Lessons from Baby Carrots, the Wanna Be Junk Food
Grocery shopping the other day, I was startled by the challenge thrown down by the baby carrots: Eat ‘em Like Junk Food. Wow! When you put it like that, baby carrots sound like the bad boys of produce.
Baby carrots are actually a cross between the practical – avoiding wasting the carrots that don’t look supermarket perfect – and marketing brilliance, as there is no such thing as a baby carrot, only a full-grown carrot peeled down to baby-size. According to a fascinating article by Fast Company, carrot consumption in the US doubled in the decade after baby carrots were introduced. (That quite an argument for chopping things down to bite-size.)
The same Fast Company article shares some facts we moms need to know. In developing an approach for carrots, agency employees observed suburban moms unpacking groceries and noted:
- Kids seldom go to the refrigerator for snacks; instead, they go to the cupboard or pantry
- One insightful kid called the vegetable drawer the “Drawer of death.” Isn’t it the truth? How many things have you found that perished in the back of that drawer?
- Baby carrots are usually visible, out on a shelf, which is an advantage over regular carrots and probably other veggies.
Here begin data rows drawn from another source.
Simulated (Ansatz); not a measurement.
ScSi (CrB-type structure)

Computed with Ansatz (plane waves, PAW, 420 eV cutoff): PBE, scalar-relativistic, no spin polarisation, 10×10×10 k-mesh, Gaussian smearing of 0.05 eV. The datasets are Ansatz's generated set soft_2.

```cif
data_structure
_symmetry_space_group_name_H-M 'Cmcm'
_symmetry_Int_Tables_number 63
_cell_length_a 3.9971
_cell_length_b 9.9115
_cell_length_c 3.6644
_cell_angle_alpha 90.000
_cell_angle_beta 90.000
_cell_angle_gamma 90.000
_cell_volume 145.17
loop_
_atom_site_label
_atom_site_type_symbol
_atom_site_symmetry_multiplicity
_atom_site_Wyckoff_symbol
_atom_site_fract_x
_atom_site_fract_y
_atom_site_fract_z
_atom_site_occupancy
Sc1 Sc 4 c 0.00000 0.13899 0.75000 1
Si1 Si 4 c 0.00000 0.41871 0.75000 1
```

I admit this carrots-as-junk food concept has got me thinking differently about this humble root vegetable. We are so used to Cheetos and Doritos, we take for granted that carrots are already neon orange. They can be eaten directly out of the bag and are fun to dip. A little flashy packaging (which is in the works) and they might look almost as exciting as the other stuff that is sold in the check-out aisle.
The day your kids start begging you for a bag of carrots, you’ll know the junk food campaign was successful. In the meantime, 1) Get your veggies out of the drawer of death and onto a shelf, and 2) steer your kids to the fridge rather than the pantry.